The week 2 assignemnt requires to collect user reviews for movies . To constuct various tables to store the user information, survey and movies information. So that some meanginfull inference can be deduced from them.
The survey results below shows what survey ratings provided by which user to which movie. Based on the survey rating data, we normalized the data tables and segeregated the data into different tables.
The various data survey elements corresponds to:-
movies_survey <- read_csv("SurveyTemplate.csv")
#View(movies_survey)
DT::datatable(movies_survey , options = list(pageLength = 5))
Data from survey is loaded into the database and then based on the normalization we segeregated the data into various tables. Below part of code shows how we can make native connection to DB using DBI and native DB libraries. Or else we can use the ODBC connection using RODBC bridge. Below both the techniques have been shown how they work in making the connection.
con <- dbConnect(dbDriver('MySQL'),dbname="movies_sch",user="root",password="newrootpassword", port=3306, host="localhost")

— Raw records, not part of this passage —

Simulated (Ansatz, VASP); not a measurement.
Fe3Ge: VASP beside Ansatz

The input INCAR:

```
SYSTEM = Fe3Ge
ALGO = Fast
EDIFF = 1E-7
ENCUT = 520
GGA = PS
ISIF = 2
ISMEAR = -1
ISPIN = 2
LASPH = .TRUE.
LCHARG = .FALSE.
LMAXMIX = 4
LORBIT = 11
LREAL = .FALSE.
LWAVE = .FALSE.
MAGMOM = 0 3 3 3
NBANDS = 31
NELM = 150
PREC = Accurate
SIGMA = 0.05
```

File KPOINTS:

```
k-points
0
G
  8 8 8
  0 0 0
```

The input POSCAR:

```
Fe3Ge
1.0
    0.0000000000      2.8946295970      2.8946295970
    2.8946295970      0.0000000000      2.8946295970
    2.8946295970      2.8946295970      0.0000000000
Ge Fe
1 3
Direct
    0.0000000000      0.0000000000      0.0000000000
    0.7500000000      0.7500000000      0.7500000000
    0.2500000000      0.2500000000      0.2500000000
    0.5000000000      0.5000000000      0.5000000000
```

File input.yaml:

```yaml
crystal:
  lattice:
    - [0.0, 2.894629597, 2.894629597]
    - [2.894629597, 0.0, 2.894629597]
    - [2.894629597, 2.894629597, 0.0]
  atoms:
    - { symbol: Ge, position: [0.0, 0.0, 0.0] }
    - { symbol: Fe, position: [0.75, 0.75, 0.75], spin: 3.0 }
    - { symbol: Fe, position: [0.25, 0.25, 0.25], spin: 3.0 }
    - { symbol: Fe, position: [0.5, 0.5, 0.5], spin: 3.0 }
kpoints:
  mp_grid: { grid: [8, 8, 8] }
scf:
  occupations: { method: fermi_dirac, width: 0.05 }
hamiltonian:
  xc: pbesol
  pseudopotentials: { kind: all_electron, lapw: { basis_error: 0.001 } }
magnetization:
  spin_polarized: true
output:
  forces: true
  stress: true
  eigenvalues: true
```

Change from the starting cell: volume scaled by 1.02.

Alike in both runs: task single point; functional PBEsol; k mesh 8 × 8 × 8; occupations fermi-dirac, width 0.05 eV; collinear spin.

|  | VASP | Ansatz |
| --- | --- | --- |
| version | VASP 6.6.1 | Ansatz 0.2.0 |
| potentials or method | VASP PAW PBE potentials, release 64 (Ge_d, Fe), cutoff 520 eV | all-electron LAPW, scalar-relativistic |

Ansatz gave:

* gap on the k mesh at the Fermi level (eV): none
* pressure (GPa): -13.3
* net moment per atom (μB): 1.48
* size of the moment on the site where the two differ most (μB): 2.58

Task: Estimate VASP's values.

listTab <- dbListTables(con)
listTab[1]
## [1] "movies"
#Movies
dbReadTable(con,listTab[1])
## X.ID Movie_Name Genre
## 1 1 Lego Movie 2 Animation
## 2 2 Cold Pursuit Action
## 3 3 The Prodigy Horror
## 4 4 Under the Eiffel Tower Romance
## 5 5 The Upside Comedy
## 6 6 Glass Drama/Sci-fi
listTab[2]
## [1] "participants"
#Participants
dbReadTable(con,listTab[2])
## ID First.Name Last.Name Age Gender
## 1 1 Laura Belcher 39 F
## 2 2 Elyse Johns 42 F
## 3 3 Thomas Cook 20 M
## 4 4 David schummer 65 M
## 5 5 Chris Hendry 10 M
## 6 6 Jason Beans 29 M
listTab[3]
## [1] "rating"
#Rating
dbReadTable(con,listTab[3])
## RatingID Description
## 1 1 Not Interested
## 2 2 Poor
## 3 3 Average
## 4 4 Good
## 5 5 Exceptional
listTab[4]
## [1] "surveytable"
#SurveyTable
dbReadTable(con,listTab[4])
## PersonID MovieID RatingID
## 1 1 1 1
## 2 2 1 4
## 3 3 1 3
## 4 4 1 3
## 5 5 1 5
## 6 6 1 1
## 7 1 2 3
## 8 2 2 2
## 9 3 2 5
## 10 4 2 2
## 11 5 2 3
## 12 6 2 3
## 13 1 3 2
## 14 2 3 1
## 15 3 3 4
## 16 4 3 1
## 17 5 3 1
## 18 6 3 4
## 19 1 4 5
## 20 2 4 5
## 21 3 4 2
## 22 4 4 4
## 23 5 4 2
## 24 6 4 4
## 25 1 5 3
## 26 2 5 3
## 27 3 5 4
## 28 4 5 3
## 29 5 5 4
## 30 6 5 4
## 31 1 6 4
## 32 2 6 4
## 33 3 6 2
## 34 4 6 4
## 35 5 6 1
## 36 6 6 3
dbDisconnect(con)
## [1] TRUE
odbConn <- odbcConnect("odbcConn")
sqlquery1 <- "SELECT participants.`First Name`, participants.`Gender` , rating.`Description` , rating.`RatingID` , movies.`Movie_Name` , movies.`Genre` FROM surveytable LEFT JOIN ( participants , rating , movies ) ON (participants.ID = surveytable.PersonID AND rating.RatingID = surveytable.RatingID AND movies.` ID` = surveytable.MovieID) order by participants.`First Name` , rating.`Description`"
df_survey <- sqlQuery(odbConn, sqlquery1)
head(df_survey , 10)
## First Name Gender Description RatingID Movie_Name
## 1 Chris M Average 3 Cold Pursuit
## 2 Chris M Exceptional 5 Lego Movie 2
## 3 Chris M Good 4 The Upside
## 4 Chris M Not Interested 1 The Prodigy
## 5 Chris M Not Interested 1 Glass
## 6 Chris M Poor 2 Under the Eiffel Tower
## 7 David M Average 3 Lego Movie 2
## 8 David M Average 3 The Upside
## 9 David M Good 4 Under the Eiffel Tower
## 10 David M Good 4 Glass
## Genre
## 1 Action
## 2 Animation
## 3 Comedy
## 4 Horror
## 5 Drama/Sci-fi
## 6 Romance
## 7 Animation
## 8 Comedy
## 9 Romance
## 10 Drama/Sci-fi
qplot(Genre, RatingID, data=df_survey,xlab = "Genre", ylab = "Rating", main = "Individual Movie Rating by Reviewer") + facet_wrap(~`First Name`+`Gender`) + theme(axis.text.x = element_text(angle = 90, hjust = 1))
close(odbConn)
We can infer from above plot that every user has thier own preference for Genre of movies. Like Laura & Elyse has more preference towards Romance Genre , and similarly Chris has more interest in Animation movies, whereas Thomas has more interest in Action movies. Jason and David have interest in varied genres. So now we can use this inference to present them movies in the genres which they prefer more.